Cadillac's fins began as modest lumps at the trailing part of the rear fenders, but in 1956-57 Chrysler started a brief, intense fad for large fins of varying shapes that eventually assumed rococo grandeur. Cadillac stylists (well, perhaps more marketing staff than the stylists, though the about-to-be-retired styling supremo Harley Earl had to have agreed) were swept up in the craze and created the most extreme, outrageous Cadillac fins for 1959.
Sanity began to return to the American automobile industry as 1960 approached. Bill Mitchell, Earl's successor, favored crisp, well-tailored styling and began the process of de-finning Cadillac for the 1960 model year when he finally was able to affect what was in the production development pipeline.
This photo shows the apex of Cadillac tail fin extremism, a reply to what Chrysler successfully offered in 1957.
Cadillac was stuck with the same bloated body it had in '59, but the fins were lowered and simplified with the elimination of the tail light housings and some minor reshaping.
This model year marked a restyled body. Tail fins were flattened and slightly lowered. However, an echo or counter-fin was added to the lower part of the rear fender zone. This helped to make the car less heavy-looking.

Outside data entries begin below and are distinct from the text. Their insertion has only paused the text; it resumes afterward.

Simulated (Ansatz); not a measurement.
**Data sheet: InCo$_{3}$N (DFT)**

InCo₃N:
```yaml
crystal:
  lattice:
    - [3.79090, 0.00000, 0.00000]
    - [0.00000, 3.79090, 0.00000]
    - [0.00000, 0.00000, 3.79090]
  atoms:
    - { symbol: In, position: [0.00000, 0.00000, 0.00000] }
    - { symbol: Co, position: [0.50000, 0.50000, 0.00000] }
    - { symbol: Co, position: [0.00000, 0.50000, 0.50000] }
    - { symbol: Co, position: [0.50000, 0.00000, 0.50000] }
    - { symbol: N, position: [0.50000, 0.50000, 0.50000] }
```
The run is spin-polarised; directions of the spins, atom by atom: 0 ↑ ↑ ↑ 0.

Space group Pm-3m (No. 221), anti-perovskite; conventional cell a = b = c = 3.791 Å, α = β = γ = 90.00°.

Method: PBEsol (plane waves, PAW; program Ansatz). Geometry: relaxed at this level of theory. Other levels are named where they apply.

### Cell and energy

Cadillac styling was almost unchanged for 1962.
1963 brought a revised body: note the straighter A-pillar and cleaned-up sides. The lower "fins" are gone, but the tail fins are essentially unchanged.
Tail fins might be slightly lower for 1964.
Now the fins are gone, as seen in this brochure photo that looks like it might have been taken at GM's Tech Center where corporate research and styling were located.